Gadda's first published volumes were collections of short stories which came out in small — almost clandestine— editions. Some of the books were published, wholly or partly, at the author's expense. But despite this secret manner of revealing his works, Gadda soon attracted the attention of the Italian critics and of a small but devoted band of readers. And, in time, those critics and readers included editors of two of Italy's leading publishing firms, Garzanti and Einaudi, who, after the Second World War, began to bring out Gadda's opera omnia in a more accessible manner, attracting new readers and renewed critical attention. And it was the influence of the Italian critics and publishers which brought about Gadda's being awarded the Prix International de Litterature at Corfu in 1963 for La cognizione del dolore.
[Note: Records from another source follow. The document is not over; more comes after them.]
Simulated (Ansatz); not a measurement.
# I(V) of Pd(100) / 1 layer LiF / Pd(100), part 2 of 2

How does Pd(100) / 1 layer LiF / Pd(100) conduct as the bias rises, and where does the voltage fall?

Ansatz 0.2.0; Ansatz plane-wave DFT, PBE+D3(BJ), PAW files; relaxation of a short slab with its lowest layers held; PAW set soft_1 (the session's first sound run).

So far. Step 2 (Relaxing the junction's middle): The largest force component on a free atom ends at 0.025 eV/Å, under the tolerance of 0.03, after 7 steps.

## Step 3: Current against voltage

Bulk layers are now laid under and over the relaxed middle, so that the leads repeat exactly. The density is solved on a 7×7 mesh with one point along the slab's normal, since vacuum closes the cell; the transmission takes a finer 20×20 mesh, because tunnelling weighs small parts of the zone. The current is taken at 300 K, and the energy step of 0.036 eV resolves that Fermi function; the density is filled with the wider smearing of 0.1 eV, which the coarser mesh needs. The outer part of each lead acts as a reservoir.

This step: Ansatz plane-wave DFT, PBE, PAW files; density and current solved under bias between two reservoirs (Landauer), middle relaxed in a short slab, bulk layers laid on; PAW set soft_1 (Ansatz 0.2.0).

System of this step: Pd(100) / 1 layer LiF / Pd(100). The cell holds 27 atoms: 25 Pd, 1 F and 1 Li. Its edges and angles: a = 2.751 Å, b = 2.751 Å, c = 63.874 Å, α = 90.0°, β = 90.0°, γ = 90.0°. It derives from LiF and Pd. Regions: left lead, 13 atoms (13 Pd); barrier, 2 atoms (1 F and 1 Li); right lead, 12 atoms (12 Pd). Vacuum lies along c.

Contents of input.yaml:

This prize came as something of a shock to the Italian literary world — where Gadda, though considered the country's most significant prose master, was still more or less a coterie possession — and as a complete surprise to critics and readers in other countries, where Gadda's name was known, at most, to a few specialists of Italian literature. A piece of Gadda's journalism (journalism, always, of a very unorthodox nature) had been translated into English for a special number of The Texas Quarterly, but otherwise his work had been totally ignored. A story of his then appeared, in English, in the review Art and Literature in Paris, and an article on his work was translated for a recent Italian number of The London Magazine. The present translation of Il pasticciaccio follows translations into French, German, and Dutch.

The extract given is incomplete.